In early drafts of Frozen 2, Buck and Lee had Anna and Kristoff temporarily breaking up in act two. While that story point stayed in for quite some time, they ultimately deemed it distracting, not lessened by the fact that no one thought the pair could stay broken up for the duration of the film. More than that, though, it diminished the attention on the central relationship of the film. “We call it the power of Anna and Elsa,” Buck says. “Any time the story strays from them for too long and the story becomes about something else and not Anna and Elsa’s relationship, it just doesn’t feel right. So we always go back to the core, which is Anna and Elsa. We love the Anna-and-Kristoff relationship, but it started to take over too much. This is Anna and Elsa’s story.”

Perhaps no sequence in the film is as showstopping as “Show Yourself,” the moment where Elsa discovers not only who had been calling her but why she was chosen to be gifted with such immense powers. During the song, Elsa discovers the siren beckoning her was the spirit of her own mother, Iduna (Evan Rachel Wood). This was the sequence that underwent the most changes, so much so it was the final thing animated for the film even though a draft of the sequence was done before Anderson-Lopez and Lopez wrote the song. “We knew some key story points for the sequence, but a lot of it was working it out in real time,” Buck says. “What would she see? We wanted to play with a bunch of ideas to get them inspired.” The songwriters then penned a version that lasted upwards of six minutes, but all agreed it just wasn’t working. Once the filmmakers decided it would be Iduna calling Elsa, the songwriters went back to the drawing board, and now the end of the tune features a reprise of “All Is Found,” the lullaby Iduna sings to a young Anna and Elsa that opens the film. It gives the moment a powerful coda. “All these things feel like they should have been easy, but you try all these other avenues. We even tried a reprise of ‘Let It Go’ in that moment instead of the lullaby. As much as we loved that idea, it wasn’t as powerful as the mother singing. It took a while to get there.”

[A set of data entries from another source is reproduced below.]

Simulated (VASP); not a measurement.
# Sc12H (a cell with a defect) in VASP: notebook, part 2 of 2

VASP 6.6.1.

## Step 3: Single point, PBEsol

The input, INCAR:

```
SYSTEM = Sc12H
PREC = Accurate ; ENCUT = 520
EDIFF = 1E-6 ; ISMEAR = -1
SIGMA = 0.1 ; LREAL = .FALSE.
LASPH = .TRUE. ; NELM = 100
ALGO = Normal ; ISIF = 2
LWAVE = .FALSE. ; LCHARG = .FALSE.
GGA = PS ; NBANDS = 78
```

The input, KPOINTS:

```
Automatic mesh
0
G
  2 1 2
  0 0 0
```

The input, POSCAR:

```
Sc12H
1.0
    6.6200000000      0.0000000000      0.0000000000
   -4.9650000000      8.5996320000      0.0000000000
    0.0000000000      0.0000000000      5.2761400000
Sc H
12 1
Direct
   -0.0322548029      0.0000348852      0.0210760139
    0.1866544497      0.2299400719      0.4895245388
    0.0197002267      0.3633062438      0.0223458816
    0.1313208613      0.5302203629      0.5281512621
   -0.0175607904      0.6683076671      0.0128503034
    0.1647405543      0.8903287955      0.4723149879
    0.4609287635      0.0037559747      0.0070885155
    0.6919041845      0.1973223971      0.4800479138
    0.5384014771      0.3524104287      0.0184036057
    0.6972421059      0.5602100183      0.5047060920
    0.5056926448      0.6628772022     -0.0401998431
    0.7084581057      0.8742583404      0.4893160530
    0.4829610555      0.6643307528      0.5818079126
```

For an animated film directed at children, Frozen 2’s plot veers into the dark toward its conclusion, a bold and wonderful choice for the franchise, even if the story mechanics are a bit convoluted. After Elsa follows the siren call to the mythical island of Ahtohallan, she discovers a terrible truth about her and Anna’s family: Their grandfather, the former king of Arendelle, had betrayed his allies, a woodsfolk known as the Northuldra. It was during this conflict that Anna and Elsa’s father—then a young boy—was knocked unconscious and rescued from a fire by a Northuldra girl, who would later become their mother. The revelation that their grandfather was responsible for this decades-long conflict shocks the girls and pushes them to make things right by the Northuldra. It also brings up deeper topics like reparations, usually not topics you find in a Disney film. But Buck was never afraid to wade into deeper waters. “I grew up on the Disney classics, as we all did, and Pinocchio is one of my favorite films,” he says. “There are a lot of dark elements to that one. But Walt was wonderful about being able to balance the darker elements, which you need for a very rich story, with the lighter and fun stuff. We felt we had to go to places that might push our audience a bit. I’m always amazed by the younger audiences. We never talk down to them, and they always rise up. There’s something about watching these films. They can go to scary places, but when you survive it you feel stronger. That’s how I was when I saw what Pinocchio went through. I put myself in his shoes, and as a young kid I thought, If he can survive the belly of a whale, I can get through stuff that’s going on at school.”

Those past films and his work on the studio’s current legacy will forever be personal for Buck. He began working as an animator at Disney in 1978, learning under Eric Larson, one of the studio’s famed Nine Old Men. Though he left the company to direct 2007’s Oscar-nominated Surf’s Up for Sony Animation, he was lured back the following year. And now, not only has his creative partner Lee been named chief creative officer of Walt Disney Animation Studios, but Buck confirms he’s working on a new original film there. “I’m not going anywhere,” he says of Disney. “Eric handed down [the legacy of] Walt’s storytelling and Walt’s sense of entertainment to my generation. It’s quite a challenge to try and live up to that, but my goal is to carry that torch.”